And how many planes did it actually shoot down?
The Bofors 40mm, together with the Oerlikon 20mm, were the principle automatic AAA defense weapons of the US Navy during the war (though many other nations used the types, especially the British). When talking about AAA defenses, you need to consider 1) the qualities of the gun itself (ballistics, reliability, jamming, etc), 2) the type of ammunition, and 3) the method of aiming.
To add to what the other user posted, you can read more about the American VT proximity rounds here.
As for the aiming, this varied with the type of ship the gun was installed in. In a small vessel, or an isolated battery on a larger ship, the gun might well be fired under local control, with the gunner seated behind a sight and moving the weapon manually and guessing how much to lead the target. Larger vessels often had a fire control system, wherby one or more 40mm weapons would be "slaved" to the more advanced optics of some sort of solution-computing predictor in the fire control station. After the war, radar-guidance replaced these optical predictors, making the weapons even more accurate; derivatives of the Bofors 40mm are still in service today with these advanced fire control radars, and pose a high threat to any aircraft within it's engagement zone.

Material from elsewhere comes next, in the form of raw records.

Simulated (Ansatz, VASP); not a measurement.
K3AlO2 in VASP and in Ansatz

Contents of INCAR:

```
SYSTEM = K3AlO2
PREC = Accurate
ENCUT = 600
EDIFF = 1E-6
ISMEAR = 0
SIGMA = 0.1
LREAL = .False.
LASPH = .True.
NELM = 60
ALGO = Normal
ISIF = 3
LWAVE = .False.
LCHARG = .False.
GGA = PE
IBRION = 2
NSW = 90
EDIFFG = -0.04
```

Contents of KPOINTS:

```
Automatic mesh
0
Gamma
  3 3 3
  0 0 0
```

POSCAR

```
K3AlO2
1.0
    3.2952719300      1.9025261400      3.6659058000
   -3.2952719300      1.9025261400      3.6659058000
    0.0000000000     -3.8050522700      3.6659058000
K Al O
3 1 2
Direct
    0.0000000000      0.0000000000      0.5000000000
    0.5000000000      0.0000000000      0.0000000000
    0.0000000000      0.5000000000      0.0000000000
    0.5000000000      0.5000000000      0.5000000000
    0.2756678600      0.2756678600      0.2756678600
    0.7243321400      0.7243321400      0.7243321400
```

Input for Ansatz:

However, a weapon is only as good as it can be aimed, and aircraft were winning the arms race between planes and air defenses during WW2. Compare this image with this one. The first one is a German Bayern-class battleship from the First World War. Note the clean deck, and how little tertiary armament is visible. The second one is of two American Iowa-class battleships from the end of the Second World War. The only thing that could be done to defend ships from aerial attack, short of using fighters to take down aircraft that were attacking the ships, was to cram them with as many AAA weapons as possible to ensure a hit. If a ship was under attack by enemy aircraft, AAA was the last resort, not a primary defense. The primary defense were fighter aircraft sent out to intercept attackers before they came within sight of the ships.
At War With the Wind, by David Sears, is a good book about the US Navy's fight against Kamikaze attacks, and is a good source to get a handle on AAA defenses, how they worked, and their limitations.
Piggyback Question: What happened to the rounds/shrapnel of the rounds that were sent up, but did not hit planes? Was there a constant terrible rain of rounds upon the homeland are the rounds completed their arc?
Here is a report produced by the US Navy shortly after the war that summarizes the effectiveness of its various AA guns. Since these are wartime reported kills the numbers may be inflated, but it should be a decent guide, especially with regards to percentages per gun and rounds required per kill.
In brief, the Bofors 40mm shot down 742.5 planes, or 33% of the total AA victories, and required an average of 1713 rounds per kill.
This source:
http://www.history.navy.mil/library/online/antiaircraft_action_summary_wwii.htm
Estimates that 200 enemy planes were shot down by US merchant ships in WWII and that enemy planes sunk or damaged 124 US merchant ships.
I remember reading somewhere that it was considered that defensive AA fire from merchant ships improved ship survivability, as it deterred the attacking planes from pressing home a more accurate attack. Unfortunately, I cannot find the source.
The same source credits the 40mm gun as the most effective AA armament in the US battle fleet. It credits the 40mm with 742 enemy aircraft kills vs. 617 for 20mm guns, 346 for 5"VT rounds, 342 for 5"Com rounds, 87 for 3" rounds, 65 for .50 cal, and 48 for other ammo.
The source claims that 7,600-7,800 enemy aircraft came within AA range of US ships. Of these, 2,773 (note: includes 2,256 "assessed kills" plus an estimate of damaged planes which did not successfully return to base) were shot down by AA, and another 314 were lost through crashes (suicide crashes) on US ships (the explanation for why planes lost to suicide crashes are counted as fewer than ships damaged by suicide crashes is that the source claims 314 suicide plane hits on ships with the rest being damaging misses (presumably some counted as shot down by AA)).
The source reckons that 114 US ships were sunk by enemy aircraft in WWII, and 435 damaged (425 of the 549 US ships sunk or damaged were warships, 124 were merchant ships) (143 of the total sunk and damaged by bombs, 51 by torpedoes, 352 by suicide attacks, 3 by strafing).
The source further estimates that of the 7,600 enemy planes coming into AA range of US ships, 715 actually made a sinking or damaging hit on a US ship (sometimes several planes hitting the same ship).
How accurate these estimates are is unknown.
If they are roughly accurate, the 40mm Bofors was a pretty effective AA defense. The total number of AA kills by the Bofors in WWII would need to include kills by Bofors deployed by forces other than the US navy and Merchant Marine, but I have been unable to find any sources for those.
I'm not really a historian, just a fanatic.
The guns were pretty useful but only in big numbers. It would take thousands of rounds to take down a plane or bomber. It wasn't necessarily the gun that did the killing but the ammunition. I believe about a year into the second world war, the allies created radio frequency rounds which would explode when they detected a nearby airplane. These rounds were much more effective than the earlier flak guns that had to be set to explode at a certain altitude.
The aa guns at the time we're very useful but are nothing compared to today's anti aircraft weapons.